Aegon N.V. (NYSE:AEG) Q3 2022 Earnings Conference Call November 10, 2022 3:00 AM ET
Company Participants
Jan Willem Weidema - Head, Investor Relations
Lard Friese - Chief Executive Officer
Duncan Russell - Chief Transformation Officer
Matt Rider - Chief Financial Officer
Conference Call Participants
Andrew Baker - Citi
Robin van den Broek - Mediobanca
Cor Kluis - AAOB
David Barma - Exane
Michael Huttner - Berenberg
Ashik Musaddi - Morgan Stanley
Michele Ballatore - KBW
Steven Haywood - HSBCIB
Nasib Ahmed - UBS
Jan Willem Weidema
Thank you for joining this conference call on Aegon's Third Quarter 2022 Results. Before we start we would like to ask you to review our disclaimer on forward-looking statements which you can find at the back of the presentation.
With me today are Aegon's CEO, Lard Friese; CFO, Matt Rider; and Chief Transformation Officer, Duncan Russell who will take you through our 3Q results and the progress we are making in the transformation of Aegon. After that we will continue with our Q&A session.

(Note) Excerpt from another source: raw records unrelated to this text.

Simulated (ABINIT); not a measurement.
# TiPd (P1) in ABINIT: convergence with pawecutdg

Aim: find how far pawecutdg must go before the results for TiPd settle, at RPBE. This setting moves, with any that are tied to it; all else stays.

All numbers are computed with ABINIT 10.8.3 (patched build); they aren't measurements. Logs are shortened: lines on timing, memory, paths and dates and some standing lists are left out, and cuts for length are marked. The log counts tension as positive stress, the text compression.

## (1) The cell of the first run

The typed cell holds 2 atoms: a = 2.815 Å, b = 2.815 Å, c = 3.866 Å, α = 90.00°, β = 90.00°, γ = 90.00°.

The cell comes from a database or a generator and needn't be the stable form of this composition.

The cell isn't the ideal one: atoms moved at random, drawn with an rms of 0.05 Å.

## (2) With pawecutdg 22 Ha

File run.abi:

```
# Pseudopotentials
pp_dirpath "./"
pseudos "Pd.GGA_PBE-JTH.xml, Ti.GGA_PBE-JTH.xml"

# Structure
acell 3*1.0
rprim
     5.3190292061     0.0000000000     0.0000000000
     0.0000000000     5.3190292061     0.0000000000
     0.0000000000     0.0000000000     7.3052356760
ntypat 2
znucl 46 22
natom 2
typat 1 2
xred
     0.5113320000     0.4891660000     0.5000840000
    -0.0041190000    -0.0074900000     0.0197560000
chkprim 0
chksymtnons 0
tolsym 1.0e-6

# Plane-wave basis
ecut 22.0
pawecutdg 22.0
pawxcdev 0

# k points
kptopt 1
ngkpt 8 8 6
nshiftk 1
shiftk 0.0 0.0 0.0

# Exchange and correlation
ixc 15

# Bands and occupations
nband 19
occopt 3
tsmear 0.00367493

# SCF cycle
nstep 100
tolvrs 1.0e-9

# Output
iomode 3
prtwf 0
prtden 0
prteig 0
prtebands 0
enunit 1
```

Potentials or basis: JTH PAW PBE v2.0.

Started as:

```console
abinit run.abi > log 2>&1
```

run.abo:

And on that note, I would like to give the floor to Lard Friese.
Lard Friese
Yes. Thanks Jan Willem and good morning everyone. We appreciate that you're joining us on today's call. It's been a busy few months for us here at Aegon and I want to start by running you through our achievements on slide number two.
In the past few months we have taken a number of important steps in the transformation of Aegon. We have made substantial progress on our operational improvement plan and taken additional actions to maximize the value of both our US variable annuity book and TLB, our high net worth insurance business. And of course, we recently announced the combination of Aegon the Netherlands with ASR.
We also made solid progress on our ambition to grow our strategic assets, especially in our life and retirement businesses despite continued financial market volatility and political unrest.
Our operating results in the third quarter declined by 11% on a constant currency basis, reflecting adverse market conditions that more than offset an improvement in claims experience in the United States expense savings and the benefit from growth initiatives.
Based on extensive analyses and the learnings from engagements with third-parties, we have concluded that the best option with respect to our US variable annuity portfolio is to continue to own and actively manage it at least in the near-term.